7. Notices. Any notice or communication required or permitted by any provision of this Award Agreement to be given to you generally shall be in writing and generally shall be delivered electronically, personally, or by certified mail, return receipt requested, addressed to you at the last address that the Company had for you on its records. Any notice or communication required or permitted by any provision of this Award Agreement to be given by you must be in writing and delivered personally or by certified mail, return receipt requested, addressed to the Company’s HR Manager at its corporate headquarters. Each party may, from time to time, by notice to the other party hereto, specify a new e-mail or address for delivery of notices relating to this Award Agreement. Any such notice shall be deemed to be given as of the date such notice is personally delivered or properly mailed.

8. Binding Effect. Except as otherwise provided in this Award Agreement or in the Plan, every covenant, term, and provision of this Award Agreement shall be binding upon and inure to the benefit of the parties hereto and their respective heirs, legatees, legal representatives, successors, transferees, and assigns.
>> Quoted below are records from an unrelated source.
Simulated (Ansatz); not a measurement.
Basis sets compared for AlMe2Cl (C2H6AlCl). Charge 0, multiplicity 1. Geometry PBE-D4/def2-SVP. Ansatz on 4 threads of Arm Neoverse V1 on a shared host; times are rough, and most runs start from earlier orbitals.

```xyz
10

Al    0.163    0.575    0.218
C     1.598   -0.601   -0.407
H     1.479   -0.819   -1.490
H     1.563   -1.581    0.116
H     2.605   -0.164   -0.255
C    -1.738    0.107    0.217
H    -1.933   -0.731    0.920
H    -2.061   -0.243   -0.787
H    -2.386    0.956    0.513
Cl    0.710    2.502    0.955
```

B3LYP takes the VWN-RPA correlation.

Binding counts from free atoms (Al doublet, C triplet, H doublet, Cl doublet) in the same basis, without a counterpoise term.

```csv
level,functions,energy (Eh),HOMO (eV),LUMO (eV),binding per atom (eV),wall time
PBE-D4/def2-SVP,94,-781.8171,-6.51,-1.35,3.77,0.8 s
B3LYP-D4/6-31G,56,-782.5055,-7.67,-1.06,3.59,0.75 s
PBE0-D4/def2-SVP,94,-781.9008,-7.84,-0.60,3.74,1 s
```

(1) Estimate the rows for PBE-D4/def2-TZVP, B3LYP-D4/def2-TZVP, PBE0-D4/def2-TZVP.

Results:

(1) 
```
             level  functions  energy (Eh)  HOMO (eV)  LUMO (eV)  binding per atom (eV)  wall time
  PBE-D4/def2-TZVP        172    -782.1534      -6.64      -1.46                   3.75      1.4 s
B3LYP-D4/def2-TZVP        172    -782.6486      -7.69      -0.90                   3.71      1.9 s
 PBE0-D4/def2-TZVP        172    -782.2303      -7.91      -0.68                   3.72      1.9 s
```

9. Modifications. This Award Agreement may be modified or amended at any time, in accordance with Section 13 of the Plan and provided that you must consent in writing to any modification that adversely and materially affects your rights or obligations under this Award Agreement (with such an affect being presumed to arise from a modification that would trigger a violation of Section 409A of the Code). Notwithstanding the foregoing, the Committee may, however, take any action permitted by Section 11 of the Plan without your written consent.

10. Headings. Section and other headings contained in this Award Agreement are for reference purposes only and are not intended to describe, interpret, define or limit the scope or intent of this Award Agreement or any provision hereof.

11. Severability. Every provision of this Award Agreement and of the Plan is intended to be severable. If any term hereof is illegal or invalid for any reason, such illegality or invalidity shall not affect the validity or legality of the remaining terms of this Award Agreement.

12. Counterparts. This Award Agreement may be executed by the parties hereto in separate counterparts, each of which when so executed and delivered shall be an original, but all such counterparts shall together constitute one and the same instrument.

13. Plan Governs. By signing this Award Agreement, you acknowledge that you have received a copy of the Plan and that your Award Agreement is subject to all the provisions contained in the Plan, the provisions of which are made a part of this Award Agreement and your Award is subject to all interpretations, amendments, rules and regulations which from time to time may be promulgated and adopted pursuant to the Plan. In the event of a conflict between the provisions of this Award Agreement and those of the Plan, the provisions of the Plan shall control.

14. Investment Purposes. By executing this Award Agreement, you represent and warrant that any Shares issued to you will be held for investment purposes only for your own account, and not with a view to, for resale in connection with, or with an intent in participating directly or indirectly in, any distribution of such Shares within the meaning of the Securities Act of 1933, as amended.

15. Not a Contract of Employment. By executing this Award Agreement you acknowledge and agree that (i) any person who is terminated before full vesting of an award, such as the one granted to you by this Award Agreement, could claim that he or she was terminated to preclude vesting; (ii) you promise never to make such a claim; (iii) nothing in this Award Agreement or the Plan confers on you any right to continue an employment, service or consulting relationship with the Company, nor shall it affect in any way your right or the Company’s right to terminate your employment, service, or consulting relationship at any time, with or without Cause; (iv) unless you have a written agreement signed by the Company’s President providing otherwise, you are an at-will employee who may be terminated at any time and for any or no reason; and (v) the Company would not have granted this Award to you but for these acknowledgments and agreements.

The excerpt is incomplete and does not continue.